Thursday, January 21, 2010

US 52/US 78 Split and Kitty Hawk

Something incredible happened this week. The temperature increased by an average of 20 degrees. I worked up a sweat while biking. It brought me momentarily back to this summer, that it was the strangest and best one I've experienced yet. This summer and the next I shall be preaching the gospel, a stranger in a strange land, so I know it will get even better. The summer after that I will be driving EVERYWHERE, including the west of Alex Supertramp. It just gets better and better. It makes me think of, while on my two-and-a-half week bicycle trip, how many times I saw summer pictures of the North Carolina hillscape and yearned to see all the lushness. But back to the warm Charleston weather that is now, as I type, going away. The first experience, greeting the warm weather, was on a usual bicycle ride on my Bushy Park route on Saturday early afternoon.  I had passed by a walking trail many a time while completing my 30-mile run, but this time I went down the path. It was very adventurous for me bicycling on this root-covered walking trail. Twists and turns. I'm hooked. I get lost temporarily, which is the point of the whole venture. Not all that wander are lost. After finding my way back onto the main road, I return home, in awe. On Sunday, I roamed some more, but in a car. On my way back from church, I continued down Rivers Avenue, passing the US 52/US 78 split -- 52 going to Goose Creek and Florence and northward, 78 sprawling west into Aiken and Georgia and onward -- and sweeping by the winter swamp that has been calling to me for months now, not planning anything. I came up to where 176 begins, and felt the knee-jerk reaction to take a left and drive on up through the Holly Hill of my bicycling lusts, running alongside I-26, making its way through Columbia, Spartanburg, and finally, the mountains. However, I turned right onto Red Bank Road and enjoyed the sunshine poking through the mostly-cloudy skies down Old Back River Road and all of the country that I'm blessed with living so close to.

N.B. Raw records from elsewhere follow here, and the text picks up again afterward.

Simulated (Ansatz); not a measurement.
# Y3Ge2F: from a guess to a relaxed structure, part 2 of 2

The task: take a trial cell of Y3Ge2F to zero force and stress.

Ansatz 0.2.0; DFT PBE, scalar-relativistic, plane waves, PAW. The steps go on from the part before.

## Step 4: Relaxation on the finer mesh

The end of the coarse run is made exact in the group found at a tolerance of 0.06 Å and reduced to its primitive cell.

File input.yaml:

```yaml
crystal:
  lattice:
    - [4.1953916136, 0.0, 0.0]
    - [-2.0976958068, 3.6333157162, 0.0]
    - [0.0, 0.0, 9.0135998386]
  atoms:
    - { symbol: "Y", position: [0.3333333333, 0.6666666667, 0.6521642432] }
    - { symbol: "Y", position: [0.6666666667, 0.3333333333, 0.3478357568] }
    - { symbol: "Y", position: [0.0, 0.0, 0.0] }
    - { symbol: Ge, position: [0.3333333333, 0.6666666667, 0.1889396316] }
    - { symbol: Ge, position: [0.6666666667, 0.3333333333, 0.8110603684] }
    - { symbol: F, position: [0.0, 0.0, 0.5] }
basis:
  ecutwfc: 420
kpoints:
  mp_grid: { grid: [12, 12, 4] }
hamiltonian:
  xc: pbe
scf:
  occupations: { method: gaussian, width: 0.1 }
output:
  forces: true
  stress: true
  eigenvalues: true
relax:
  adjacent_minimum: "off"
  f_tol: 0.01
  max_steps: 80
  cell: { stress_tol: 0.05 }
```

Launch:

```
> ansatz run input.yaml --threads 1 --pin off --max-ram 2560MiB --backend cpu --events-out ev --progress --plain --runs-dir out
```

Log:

On the music side of things. I am finally, after amassing days worth of hours listening to it, buying This One Is Two, by Ralph Stanley II, the progeny of the famous Ralph Stanley. I also bought much Alison Brown, a fantastic composer and banjo player. To sate my Dobro addiction, I bought a Union Station album. I bought a few albums that contain numbers I have mentioned in my Locations, such as Jim Van Cleve's No Apologies (Devil's Courthouse) and Balsam Range's Last Train To Kitty Hawk.

Musically-Inspired Geographical Location Of The Day
Today, I go to an unexpected place, mostly for the fact that its on the coast of the Atlantic. The place is a very small town called Kitty Hawk. The only attraction there is the Wright Brothers monument and a maritime forest. All of this by the sea. This song talks about progress artistically. I love how it is written. I love the pairing of airplanes and locomotives in this song. I've always wanted to travel somewhere by train. I've been wanting to travel the Outer Banks of North Carolina for some time now. This song captures the feeling of desiring to be swept away for me.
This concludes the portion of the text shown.